Description: Define the class of natural numbers, which are all ordinal numbers that are less than every limit ordinal, i.e., all finite ordinals. Our definition is a variant of the Definition of N of BellMachover p. 471. See dfom2 for an alternate definition. Later, when we assume the Axiom of Infinity, we show _om is a set in omex , and _om can then be defined per dfom3 (the smallest inductive set) and dfom4 .

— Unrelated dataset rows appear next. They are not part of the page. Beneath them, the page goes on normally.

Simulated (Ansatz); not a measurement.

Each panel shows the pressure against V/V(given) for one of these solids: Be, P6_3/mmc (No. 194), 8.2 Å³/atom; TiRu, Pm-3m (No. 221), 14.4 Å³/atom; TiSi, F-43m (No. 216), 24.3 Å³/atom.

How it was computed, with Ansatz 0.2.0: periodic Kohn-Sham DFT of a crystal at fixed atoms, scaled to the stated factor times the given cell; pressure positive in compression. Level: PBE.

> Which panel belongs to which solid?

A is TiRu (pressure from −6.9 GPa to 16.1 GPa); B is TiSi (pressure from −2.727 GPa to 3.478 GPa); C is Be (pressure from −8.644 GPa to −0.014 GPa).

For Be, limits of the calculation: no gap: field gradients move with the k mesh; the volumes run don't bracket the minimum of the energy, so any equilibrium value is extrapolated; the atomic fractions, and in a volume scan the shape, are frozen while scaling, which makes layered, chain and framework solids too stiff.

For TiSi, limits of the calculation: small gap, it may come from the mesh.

Note: the natural numbers _om are a subset of the ordinal numbers df-on . Later, when we define complex numbers, we will be able to also define a subset of the complex numbers ( df-nn ) with analogous properties and operations, but they will be different sets. (Contributed by NM, 15-May-1994)
| Ref | Expression | ||
|---|---|---|---|
| Assertion | df-om | |- _om = { x e. On | A. y ( Lim y -> x e. y ) } |
| Step | Hyp | Ref | Expression |
|---|---|---|---|
| 0 | com | |- _om |
|
| 1 | vx | |- x |
|
| 2 | con0 | |- On |
|
| 3 | vy | |- y |
|
| 4 | 3 | cv | |- y |
| 5 | 4 | wlim | |- Lim y |
| 6 | 1 | cv | |- x |
| 7 | 6 4 | wcel | |- x e. y |
| 8 | 5 7 | wi | |- ( Lim y -> x e. y ) |
| 9 | 8 3 | wal | |- A. y ( Lim y -> x e. y ) |
| 10 | 9 1 2 | crab | |- { x e. On | A. y ( Lim y -> x e. y ) } |
| 11 | 0 10 | wceq | |- _om = { x e. On | A. y ( Lim y -> x e. y ) } |